The Parsha of Kedoshim makes a remarkable claim: Kedusha – holiness, can be found in the mundane as well as the sublime. Throughout the portion we encounter a myriad of seemingly disparate mitzvot including: honor your parents; don’t steal, lie, or curse; love your neighbor as yourself; and be mindful of what you wear and what you eat. One of these pathways to holiness is pe’ah, fulfilled at harvest time when a farmer leaves a corner of the field’s crop for the poor.
This mitzvah accrues to the farmer whether or not a poor person actually arrives to reap and benefit from the crop. Seemingly, the very act of leaving a corner cultivates the trait of generosity, so that the person becomes a more charitable giver. An ultimate benefit to the giver is that s/he becomes more God-like. This could be why all the mitzvot (in the 1st mishnah of tractate Pe’ah) that we recite at the shacharit service right after the blessings on the Torah, have no prescribed amount: God is described by the mystics as the Ein-sof (the One without limits) and so there can be no limit on our efforts to emulate the Einsof .

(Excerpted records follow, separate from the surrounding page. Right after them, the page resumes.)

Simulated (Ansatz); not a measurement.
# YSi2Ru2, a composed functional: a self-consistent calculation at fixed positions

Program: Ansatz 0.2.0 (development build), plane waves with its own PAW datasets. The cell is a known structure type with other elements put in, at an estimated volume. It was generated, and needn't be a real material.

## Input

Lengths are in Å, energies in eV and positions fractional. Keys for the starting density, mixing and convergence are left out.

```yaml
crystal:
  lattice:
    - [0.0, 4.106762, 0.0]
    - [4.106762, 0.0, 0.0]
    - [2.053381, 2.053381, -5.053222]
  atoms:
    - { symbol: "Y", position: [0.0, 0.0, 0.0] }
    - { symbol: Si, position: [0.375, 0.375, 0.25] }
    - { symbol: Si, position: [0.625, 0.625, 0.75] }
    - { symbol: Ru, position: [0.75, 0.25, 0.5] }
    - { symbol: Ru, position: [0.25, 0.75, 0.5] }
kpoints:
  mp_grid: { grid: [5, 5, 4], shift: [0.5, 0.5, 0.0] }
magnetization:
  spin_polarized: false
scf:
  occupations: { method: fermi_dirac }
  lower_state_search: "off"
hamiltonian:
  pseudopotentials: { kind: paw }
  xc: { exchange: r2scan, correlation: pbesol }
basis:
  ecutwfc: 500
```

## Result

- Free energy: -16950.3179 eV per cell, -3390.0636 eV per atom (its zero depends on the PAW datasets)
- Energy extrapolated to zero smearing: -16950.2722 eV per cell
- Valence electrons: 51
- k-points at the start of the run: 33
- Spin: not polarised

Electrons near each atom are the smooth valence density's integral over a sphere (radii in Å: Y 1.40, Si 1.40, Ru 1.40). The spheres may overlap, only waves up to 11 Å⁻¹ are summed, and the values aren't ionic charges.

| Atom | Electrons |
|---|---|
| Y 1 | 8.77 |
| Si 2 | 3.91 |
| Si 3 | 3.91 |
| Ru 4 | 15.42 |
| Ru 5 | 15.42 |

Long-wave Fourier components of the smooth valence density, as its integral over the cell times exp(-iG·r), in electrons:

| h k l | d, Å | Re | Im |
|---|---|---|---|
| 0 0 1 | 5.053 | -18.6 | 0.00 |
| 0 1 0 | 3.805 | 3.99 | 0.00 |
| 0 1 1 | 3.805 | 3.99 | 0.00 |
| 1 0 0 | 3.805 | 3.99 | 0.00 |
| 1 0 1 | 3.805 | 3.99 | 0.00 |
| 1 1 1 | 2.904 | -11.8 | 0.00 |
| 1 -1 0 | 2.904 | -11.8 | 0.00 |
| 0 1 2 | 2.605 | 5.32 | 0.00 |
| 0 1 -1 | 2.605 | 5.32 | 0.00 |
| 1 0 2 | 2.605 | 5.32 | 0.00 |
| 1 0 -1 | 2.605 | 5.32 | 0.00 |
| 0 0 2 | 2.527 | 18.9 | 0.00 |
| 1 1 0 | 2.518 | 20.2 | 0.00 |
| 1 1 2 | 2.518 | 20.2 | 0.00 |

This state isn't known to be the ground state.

On the other side of the equation, we have the recipient’s perspective. The Jersualem Talmud (at the end of tractate Peah) indicates that it is sinful not to accept tzedaka when needed; when I am in distress, I have an opportunity to become a charitable recipient – a vehicle for holiness. When I accept the charity, love, care and concern that is extended to me, I – as much as the giver – am the one that enables kedusha to be expressed in the world through the mitzvah of tzedakah. There are times when we must find a small corner of ourself that is open to setting aside our pride and receiving what others are offering us. May we be blessed to recognize that both offering help and being open to accepting the support of others are true pathways to holiness.